Facilitating shadow economy activities

The shadow economy includes both legal and illegal activities that go unreported and untaxed, often driven by opportunistic or deliberate attempts to avoid tax or exploit regulatory gaps. 

These behaviours undermine workers’ rights, disadvantage compliant businesses, and reduce funding for essential public services such as health, education and infrastructure. The shadow economy can also facilitate organised crime.

The impacts of shadow economy activities may include: 

  • workers missing out on wages, leave entitlements, and protections
  • honest businesses being undercut by those avoiding tax and super obligations
  • reduced funding for community infrastructure and disaster response.

Our compliance focus

We are committed to tackling shadow economy activities and supporting a fair and transparent tax system.  
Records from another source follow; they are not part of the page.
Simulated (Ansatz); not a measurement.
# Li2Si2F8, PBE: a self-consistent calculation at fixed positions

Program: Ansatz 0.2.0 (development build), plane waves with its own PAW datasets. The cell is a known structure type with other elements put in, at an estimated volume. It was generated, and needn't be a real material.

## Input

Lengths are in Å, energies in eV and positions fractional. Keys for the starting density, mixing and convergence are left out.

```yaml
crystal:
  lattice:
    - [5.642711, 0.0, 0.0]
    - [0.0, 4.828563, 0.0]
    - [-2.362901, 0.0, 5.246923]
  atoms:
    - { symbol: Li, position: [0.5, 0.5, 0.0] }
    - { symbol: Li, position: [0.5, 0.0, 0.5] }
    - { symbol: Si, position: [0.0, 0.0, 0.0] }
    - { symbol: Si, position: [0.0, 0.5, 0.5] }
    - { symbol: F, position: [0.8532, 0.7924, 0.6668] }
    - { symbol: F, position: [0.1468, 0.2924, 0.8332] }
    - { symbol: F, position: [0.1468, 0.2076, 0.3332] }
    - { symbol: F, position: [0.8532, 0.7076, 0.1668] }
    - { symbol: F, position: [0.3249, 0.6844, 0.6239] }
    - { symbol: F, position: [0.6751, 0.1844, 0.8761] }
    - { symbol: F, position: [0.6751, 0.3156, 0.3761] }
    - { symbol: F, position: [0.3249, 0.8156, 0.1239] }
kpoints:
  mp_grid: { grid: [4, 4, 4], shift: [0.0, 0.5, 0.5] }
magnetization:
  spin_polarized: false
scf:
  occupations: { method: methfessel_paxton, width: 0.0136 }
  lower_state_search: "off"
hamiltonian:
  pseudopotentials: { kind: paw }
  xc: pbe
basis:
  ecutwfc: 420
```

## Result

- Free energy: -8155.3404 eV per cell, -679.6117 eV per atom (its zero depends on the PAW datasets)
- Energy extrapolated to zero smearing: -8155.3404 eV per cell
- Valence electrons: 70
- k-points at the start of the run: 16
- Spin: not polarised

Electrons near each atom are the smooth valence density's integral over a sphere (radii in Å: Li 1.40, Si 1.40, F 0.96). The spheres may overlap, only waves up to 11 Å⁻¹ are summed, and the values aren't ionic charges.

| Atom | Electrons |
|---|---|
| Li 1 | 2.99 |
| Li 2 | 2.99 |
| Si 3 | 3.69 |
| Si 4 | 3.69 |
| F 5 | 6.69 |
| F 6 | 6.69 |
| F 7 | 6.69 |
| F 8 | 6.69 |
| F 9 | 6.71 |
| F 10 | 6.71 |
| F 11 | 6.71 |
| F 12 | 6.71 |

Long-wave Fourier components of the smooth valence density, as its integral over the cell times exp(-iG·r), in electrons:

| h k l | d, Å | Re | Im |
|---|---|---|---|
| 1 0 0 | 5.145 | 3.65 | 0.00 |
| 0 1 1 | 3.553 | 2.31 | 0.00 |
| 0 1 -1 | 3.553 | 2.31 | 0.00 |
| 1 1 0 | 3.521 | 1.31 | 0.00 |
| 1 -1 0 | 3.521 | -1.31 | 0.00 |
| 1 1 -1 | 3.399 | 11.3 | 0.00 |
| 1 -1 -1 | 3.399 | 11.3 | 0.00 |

Through proactive referrals and collaboration with the ATO and law enforcement agencies, we will help address tax practitioners who facilitate or enable unreported income, money laundering or other shadow economy activities.

Tax practitioner responsibilities

Tax practitioners play an important role in identifying and preventing shadow economy risks. Tax practitioners are expected to uphold compliance standards and act with integrity. 

Tax practitioners should:

  • Take reasonable care when interpreting and applying taxation laws – ask additional questions if client claims appear unusual and tailor advice to client circumstances.
  • Avoid facilitating shadow economy behaviours, such as:
    • enabling undeclared income or sales
    • overclaiming or fabricating deductions
    • underpaying wages or superannuation
    • exploiting regulatory gaps deliberately or opportunistically.
  • Help clients understand their obligations and correct false or misleading statements.

Tax practitioners who are aware of clients involved in shadow economy activities should not turn a blind eye. They are expected to ensure clients take reasonable care to comply with their tax obligations.

Tax practitioners who know of other tax practitioners facilitating shadow economy activities should notify us through significant breach reporting or a tip-off.

Overclaiming work-related expenses

Registered tax practitioners play a crucial intermediary role between taxpayers and the ATO. Taxpayers generally seek their expert services to help with personal tax compliance. However, where tax practitioners do not take reasonable care with, resulting in clients having large audit adjustments for overclaimed work-related expenses, it undermines community confidence in the tax system and client trust in the tax profession. 

Our compliance focus

We continue to work with the ATO to identify high rates of overclaimed work-related expense claims. While some overclaiming stems from genuine errors or misunderstandings, deliberate overclaiming is unlawful and undermines community confidence in the tax system.

We do not expect tax practitioners to audit their clients’ work-related expense claim. However, where things do not make sense, tax practitioners should ask further questions.

Our focus is on tax practitioners whose clients often have large work-related expense claims adjusted by the ATO. We will be looking at whether reasonable care was taken and how well the work was supervised.

Acting against tax practitioners who are involved in fraudulent activities promotes a capable trusted and well-regulated tax profession.

Tax practitioner responsibilities

Tax practitioners must:

  • take reasonable care when interpreting and applying tax laws
  • ask additional questions if client claims appear unusual
  • ensure advice is tailored to the client’s circumstances
  • consider the lawfulness of acting on client instructions and decline to act if it would be unlawful.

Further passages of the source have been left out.